Sands Casino Resort Bethlehem is planning a $90 million expansion that would add restaurants, slot machines and table games to attract the kind of players who bet thousands of dollars a hand, casino officials told The Morning Call.

An expansion the size of two football fields would carry Sands' investment in south Bethlehem to nearly $1 billion, while creating the largest gaming floor among the state's 12 casinos, and expanding a table games business that's already among the most lucrative outside of Las Vegas.

It is no coincidence that the decision to forge ahead with the project comes just days after New Jersey voters overwhelmingly decided against expanding casino gambling into northern New Jersey, preserving a market that provides Sands with roughly half of its gamblers.

Construction could begin in January in Bethlehem, but Sands CEO Mark Juliano cautioned that the project will first need the approval of the Pennsylvania Gaming Control Board. The 81 additional table games would boost Sands' stable of tables to more than 300, requiring a special approval from the gaming board because the 2004 gambling law set a 250-table limit.

"We are well above capacity, particularly on the weekend," Juliano said. "We know there are nights when people can't find an open slot machine or a seat at a table they can afford. There's a need to add space to handle the demand."

Sands is arguably Pennsylvania's most successful casino, largely on the strength of patrons who drive or bus in from northern New Jersey or New York City. And it's easily the state's most lucrative gambling hall for table games, pulling in more than $18 million a month, which is routinely 50 percent higher than its closest competitor, Parx Casino in Bucks County.

No casino has asked permission for more than 250 tables, said Richard McGarvey, Gaming Control Board spokesman.

"We always figured Sands would be the first," he said. "When it comes to tables, they are far and away beyond anyone else. No one else comes close."
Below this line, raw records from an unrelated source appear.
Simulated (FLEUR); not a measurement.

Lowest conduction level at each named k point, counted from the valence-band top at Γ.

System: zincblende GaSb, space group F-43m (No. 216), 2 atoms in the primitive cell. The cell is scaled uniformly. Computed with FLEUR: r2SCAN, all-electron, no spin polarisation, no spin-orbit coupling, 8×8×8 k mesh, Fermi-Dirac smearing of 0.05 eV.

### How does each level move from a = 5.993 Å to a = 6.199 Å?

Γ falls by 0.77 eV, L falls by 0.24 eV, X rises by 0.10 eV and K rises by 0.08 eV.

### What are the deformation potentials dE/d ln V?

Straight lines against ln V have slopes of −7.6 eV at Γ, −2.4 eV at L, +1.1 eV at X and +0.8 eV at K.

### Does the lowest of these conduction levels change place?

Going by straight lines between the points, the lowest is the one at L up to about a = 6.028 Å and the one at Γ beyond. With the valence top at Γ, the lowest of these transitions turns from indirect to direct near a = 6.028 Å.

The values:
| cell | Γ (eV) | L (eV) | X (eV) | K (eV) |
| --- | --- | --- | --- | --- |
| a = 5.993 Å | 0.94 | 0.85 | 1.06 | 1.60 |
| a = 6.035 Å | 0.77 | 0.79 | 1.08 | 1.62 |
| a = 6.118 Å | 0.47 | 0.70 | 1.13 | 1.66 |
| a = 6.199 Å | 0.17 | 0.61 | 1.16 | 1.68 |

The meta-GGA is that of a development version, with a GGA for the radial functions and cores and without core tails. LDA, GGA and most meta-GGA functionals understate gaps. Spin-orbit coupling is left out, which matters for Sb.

Despite that, Sands' $90 million bet isn't without risk. Since Pennsylvania approved gambling, new competition from Ohio, Maryland, New York, Delaware and West Virginia has caused statewide gambling revenues to plateau.

Sands has defied the trend, but its double-digit increases have slowed the past two years. Still, with more than $500 million in gross gambling revenues in 2015, the Bethlehem casino reported net revenues of $140 million.

With more than 3,000 slot machines and 237 table games, the complex attracts 9 million people a year, enticing them to lose an average of $1.5 million a day there.

Northern New Jersey casinos would have intercepted many of those patrons before they hit the Pennsylvania border. But on Election Day, nearly 80 percent of New Jersey voters rejected the plan for two new casinos, making it unlikely the question would return to the ballot in two years, which is the first time it could resurface under the law.

Across another border, competition is on the distant horizon. New York issued four licenses for upstate casinos in March. Its gambling law allows casinos to be approved for New York City seven years after the upstate licenses were awarded. That means New York City can't realistically have casinos before 2023, and the time it will take to approve and build one will probably carry it much later than that.

Sands' "north expansion" calls for a two-story, 100,000-square-foot addition on the casino's north side. It would make room for 380 more slot machines, 81 more tables and two restaurants — a noodle bar and possibly the Lehigh Valley's first Cheesecake Factory.

"We have a Grand Lux [Cafe], which owns Cheesecake Factory, in Las Vegas at the Venetian," Juliano said, referring to the casino owned by Sands' parent company, Las Vegas Sands Corp. "We have a relationship there. We don't know yet if it would be a Cheesecake Factory, but it will be something like that."

The added slot machines would bulge the casino's total to a state-high 3,543. A dedicated poker room, which calls for 30 new tables, would enable Sands to move its poker area from the center of the casino floor, freeing up prime space for more slot machines and table games, Juliano said.

The Paiza lounge, the private gambling parlor reserved for the biggest table games players, also would get more tables. Minimum bets in Paiza are $100, but some players have multimillion-dollar lines of credit with the casino and often bet tens of thousands of dollars a hand. The project would increase the number of Paiza's tables from 20 to 32.

Juliano would not say what portion of Sands' overall take comes from that room, except that it's "significant."

Sands has been working hard to attract big players. Most recently, it tore out the 30 rooms on the top floor of its hotel to install a dozen high-end suites and a private lounge where all food and liquor are free. The swankiest suites feature 1,600 square feet of space, with marble floors, four big-screen televisions and the kind of automated Toto toilets that are all the rage in Asia. When those suites aren't given to high rollers — they almost always are —they go for $675 to $900 a night.

Bethlehem Mayor Robert Donchez welcomes more investment into a casino complex that cost more than $800 million to build but he's hoping it will be followed by more investment outside the casino.

"They've been a good community partner and it's great to see them continuing to invest here," Donchez said. "But I'd like to see them start moving across the Steel property with that investment. I'm hoping this is the start of more to come."

Sands anticipates such a buildout, according to sources familar with the casino's master development plan, which includes a hotel tower costing more than $60 million and retail shops built into the former Bethlehem Steel No. 2 Machine Shop.

With its current hotel's 97 percent occupancy rate over the past three months, the tower likely would be the next project after the casino expansion.

"On a busy Friday or Saturday night, we're probably turning away 50 to 100 people because we don't have a room for them," said Greg Kite, Sands' executive director of operations.

But first things first, Juliano said.

"When it's time to add rooms we'll add rooms, but that's not now," Juliano said. "Right now we're focused on this expansion."

Juliano expects the expansion to be open by the end of 2017.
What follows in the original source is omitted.